Interesting new report just out from the Sheila McKechnie Foundation. After a 2 year inquiry into the relationship between social change, power and inequalities, the report It’s All About Power, suggests that the voluntary sector is facing an existential threat. The report argues that the sector needs a fundamental reappraisal of how it thinks about power and how it works in partnership with others. The report suggests that parts of the sector have become complacent and lack the culture, and perhaps even the will, to achieve the sort of social change that they claim to want. This might make for some uncomfortable reading.
The social sector faces an “existential threat” if it does not rethink its approach to power and partnership working, according to a new report.
It’s All About Power, published today by the Sheila McKechnie Foundation, has been produced as part of a two-year inquiry into civil society, social change and people’s experience of poverty and inequality.
The foundation said the social sector must “embrace a new way of thinking about power if it wants to create deeper solidarity for social change”.
The report says the inquiry found a genuine desire among the social sector to create better, more equitable ways of working with people, but too often they lack the culture, finance or strategies to build equitable relationships.
It says that as a result, partnerships can be “tokenistic, or even exploitative”.
The report says that many people do not find the social sector – which it defines as formally constituted organisations including charities, faith groups and campaigning groups – a welcoming or useful place and are therefore choosing to work apart from each other.
“It reduces our collective potential to create change because it misses the opportunity to combine people’s first-hand knowledge with the resource, capabilities and reach of social sector organisations,” says the report.
Sue Tibballs, chief executive of the Sheila McKechnie Foundation, said: “Without a change, we believe that social sector organisations face an existential threat – alienated from the people they were created to support, they risk losing legitimacy and even perpetuating the very inequalities they work to tackle.
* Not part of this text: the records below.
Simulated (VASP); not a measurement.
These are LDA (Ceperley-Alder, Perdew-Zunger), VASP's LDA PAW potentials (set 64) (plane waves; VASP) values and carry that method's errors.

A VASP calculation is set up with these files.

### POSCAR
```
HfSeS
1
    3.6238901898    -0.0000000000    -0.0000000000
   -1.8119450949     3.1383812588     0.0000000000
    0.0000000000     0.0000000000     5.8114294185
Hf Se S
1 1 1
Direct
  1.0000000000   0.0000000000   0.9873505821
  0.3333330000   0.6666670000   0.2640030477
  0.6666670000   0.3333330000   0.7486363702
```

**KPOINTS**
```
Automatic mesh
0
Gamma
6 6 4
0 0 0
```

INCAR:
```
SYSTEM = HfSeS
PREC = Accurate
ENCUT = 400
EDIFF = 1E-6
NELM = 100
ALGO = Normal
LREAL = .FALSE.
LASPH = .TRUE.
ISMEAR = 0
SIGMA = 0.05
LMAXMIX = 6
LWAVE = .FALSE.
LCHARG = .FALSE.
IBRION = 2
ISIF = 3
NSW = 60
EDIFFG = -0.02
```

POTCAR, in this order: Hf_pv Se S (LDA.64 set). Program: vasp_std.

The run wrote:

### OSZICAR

“So, we are issuing a challenge but also an invitation. It’s time to move on from outmoded ideas of charity and philanthropy and reshape how we work for social change.
“By starting a new conversation about power at the very heart of social sector organisations, we believe that wider civil society can become far more than the sum of its parts – and unleash our collective power to create change.”
The foundation said it would spend the next two years helping social sector organisations and individuals to explore the ideas in the report and what it means to put them into practice.